@ The Whitney
If you are in New York and looking for a great half-day, work your way to The Whitney Museum in The Meatpacking District.
To make it an indoor-outdoor experience, start your journey at West 34th Avenue, between 10th and 12th Avenues. There you will find a walkway – one end of the gorgeous, elevated High Line Park.
As you walk the 1.45 miles or 2.33 kilometres to the other end, you will see over 350 species of plants and public art in this park designed by James Corner Field Operations, Diller Scofidio + Renfro and Piet Oudolf, the planting designer. You’ll also see New Yorkers on their work breaks and visitors from around the world.
Once you reach the other end of the Highline, at the Diller-von Furstenberg Building on Gansevoort Street, you will be in easy walking distance of The Whitney. The museum’s new building was designed by Renzo Piano and opened on May 1, 2015.

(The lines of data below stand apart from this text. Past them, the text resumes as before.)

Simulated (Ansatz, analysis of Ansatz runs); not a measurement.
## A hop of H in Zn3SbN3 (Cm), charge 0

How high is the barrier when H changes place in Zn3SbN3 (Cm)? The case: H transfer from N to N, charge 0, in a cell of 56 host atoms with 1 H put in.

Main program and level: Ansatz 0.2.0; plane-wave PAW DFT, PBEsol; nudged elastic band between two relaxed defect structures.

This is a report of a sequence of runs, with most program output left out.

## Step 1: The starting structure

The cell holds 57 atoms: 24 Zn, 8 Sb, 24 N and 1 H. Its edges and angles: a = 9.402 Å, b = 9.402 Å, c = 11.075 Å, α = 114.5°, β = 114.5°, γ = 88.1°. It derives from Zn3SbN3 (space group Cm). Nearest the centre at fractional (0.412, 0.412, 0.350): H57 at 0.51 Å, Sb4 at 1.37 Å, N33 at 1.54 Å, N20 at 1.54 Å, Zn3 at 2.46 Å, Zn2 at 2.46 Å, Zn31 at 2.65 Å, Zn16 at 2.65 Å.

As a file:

Across the eight floors of the Whitney, you will find exhibitions featuring different selections from their 22,000 works by 3,000 artists from the 20th and 21st Century. On certain floors, you will also find striking outdoor works and great views of the city.
One noteworthy exhibit is Human Interest: Portraits From The Whitney’s Collection. Gertrude Vanderbilt Whitney took an interest in portraits of all kinds and the museum she founded is the richer for it.
Here are some excerpts from the Human Interest Portraits exhibition. On entering, we learn that ‘the works included in this exhibition propose diverse and often unconventional ways of representing an individual.’
Edward Hopper. Self Portrait, 1925-30
Charles Demuth. My Egypt, 1927
Robert Henri. Gertrude Vanderbilt Whitney, 1916
Henry Taylor. Huey Newton, 2007
Willem de Kooning. Woman and Bicycle, 1952-53
John D. Graham. Kali Yuga, 1952.
Rosalyn Drexler. Marilyn Pursued by Death, 1963
Rachel Harrison. Untitled, 2012
Allan D’Arcangelo. Madonna and Child, 1963
Human Interest: Portraits From The Whitney’s Collection is on at the Whitney until February 12th, 2017.